By the way, this is totally going in my blog.
If spatial-ANYTHING is valuable in science, I’m completely fucked. I’m not the only one, though…
Well, it’s less important in organic, much more important in the physics and math field. Remember all of the symmetry representations and the associated concepts in Inorganic?
The single most important thing that makes me an indisputable genius is my uncanny ability to create unprecedented analogies amongst the seemningly unrelated phenomena. The capability to draw knowledge from various obscure sources – which I have an encyclopedic knowledge of – and to combine such random bits of information in my fertile mind while recognizing their hirerto-unimagined connections.
It is somewhat regrettable that world had not fully appreciated this rare quality of mine; obviously it is only matter of time before the long-overdue awards and honorary titles will be bestowed upon me.
or there is always the “evil genius” route. Then people must notice you. Of course then they put a 00-agent on your case. Then you’re screwed.
I am fully aware of this attractive career path. When I was a little kid and got bored of collecting bugs (the only part that I realy enjoyed was killing them) I realized that what I really wanted to do with my life. I wanted to become a misantrophe. Since these early years, my powers only increased and my outlook darkened.
I hate to agree with LaClair on this one, but any half-smart undergrad entering grad school could become a good synthetic organic chemist with hard work and experience.
The ability to creatively synthesize things from photoshop, Chem-3D and Angew is also a big help.
In his defense, it was a completely green synthesis.
i guess that was the true genius step – realising you could do synthesis without chemistry
I think his approach was very valuable to the comunity. He should write a step-by-step procedure paper and publish it in Angewandte. Something like “Remarkably Simple Method for Comprehensive Data Fabrication in Total Synthesis Of Complex Natural Products”
I am so smrt… I mean smart.
Science PhD-level performance requires a 120 IQ or better. Most IQ evaluations are both verbal and math. IQ as such is not wholly indicative of performance in grade. GRE/10=IQ. SAT has been gutted. The Severely and Profoundly Gifted require tests that are normed well above 100 IQ.

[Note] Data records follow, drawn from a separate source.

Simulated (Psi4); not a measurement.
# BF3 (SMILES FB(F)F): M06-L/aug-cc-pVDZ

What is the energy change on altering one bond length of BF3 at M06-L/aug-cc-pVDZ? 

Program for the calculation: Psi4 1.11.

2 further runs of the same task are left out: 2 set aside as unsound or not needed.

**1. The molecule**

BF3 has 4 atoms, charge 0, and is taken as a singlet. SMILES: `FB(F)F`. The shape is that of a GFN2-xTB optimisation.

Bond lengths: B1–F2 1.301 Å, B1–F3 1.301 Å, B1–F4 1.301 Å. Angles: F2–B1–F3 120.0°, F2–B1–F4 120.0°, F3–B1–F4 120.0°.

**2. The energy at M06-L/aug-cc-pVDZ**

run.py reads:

Uncle Al is a high autist – no sense of left and right whatsoever, no sense of direction (gets lost in bathrooms). Wore an analog watch to assign chirality. OTOH,
http://www.mazepath.com/uncleal/chiralan.htm
caused NIST to rewrite its commercial stereochemistry software. [6.6]chiralane has a perfectly tetrahedral chiral center defined by four rigorously identical groups in turn surrounded by four rigorously identical groups each, point group T overall. The carbon skeleton isn’t only chiral, it is mathematically perfectly chiral – and software screamed and died. NIST had a merry time recoding.
DO IT! Success is the only evaluation that matters. Management is an ass.
GRE is a horrible way to measure IQ. WTF does your present knowledge or arcane vocabulary have to do with your ability to learn? I swear I feel just as dumb as I did before I knew the definition of auricle.
i agree. chemists spend a good 4 or so years learning more useful long, obscure words than the ones that appear on the GRE.
I voted for imagination, but you also have to know crap. Do you know how annoying it is to ask the crystallography professor why the reciprocal space is the fourier transform of real space and get a non-answer, or, asking the inorganic professor if two improper rotations of order 6 product up to a rotation of order 3 and getting “I’m just a poor southern boy” as an answer.
grammar, and spellig, hopefully, are not, necessary skills;
I just came across this pic from paul’s chembark blog… best pic ever.
here’s the dude that puts both traits together:
http://chemistry.berkeley.edu/...../toste.jpg
His awesomeness knows no bounds.
In Organic Chemistry, we tend to forget about the importance of MEMORY. The best way to impress people and make everyone think you’re a freakin’ genius is to remember reactions you’ve only seen once, and 4 years ago, while recovering from a hangover. THAT will make people respect you, even if you can’t have any creative ideas and all your research projects are about “enantioselective additions of diethylzinc to benzaldehyde”.
That’s so true.
GRE and IQ the straight dope. Neehaw.
IQ is not the ability to learn or anything else in particular. Here’s what it is. When Binet started the whole intelligence testing racket he discovered that almost whatever the test that test correlated positively with every other test. When the tests that correlated the most with one another and were most reliable were taken from a host of trail tests and put together the first IQ test was born.
Each of you has as many IQs as there are IQ tests. BUT. All your scores will be close to each other in percentile terms.
The Raven’s Progressive Matrices, Stanford-Binet, Wechsler, etc. all correlate with each other and each is accorded the status of intelligence tests ONLY because of this correlation.
AND the SAT, GRE, LSAT, and all the rest have as strong a correlation with these self-described IQ tests as any one of them has with the rest. In other words, they’re IQ tests.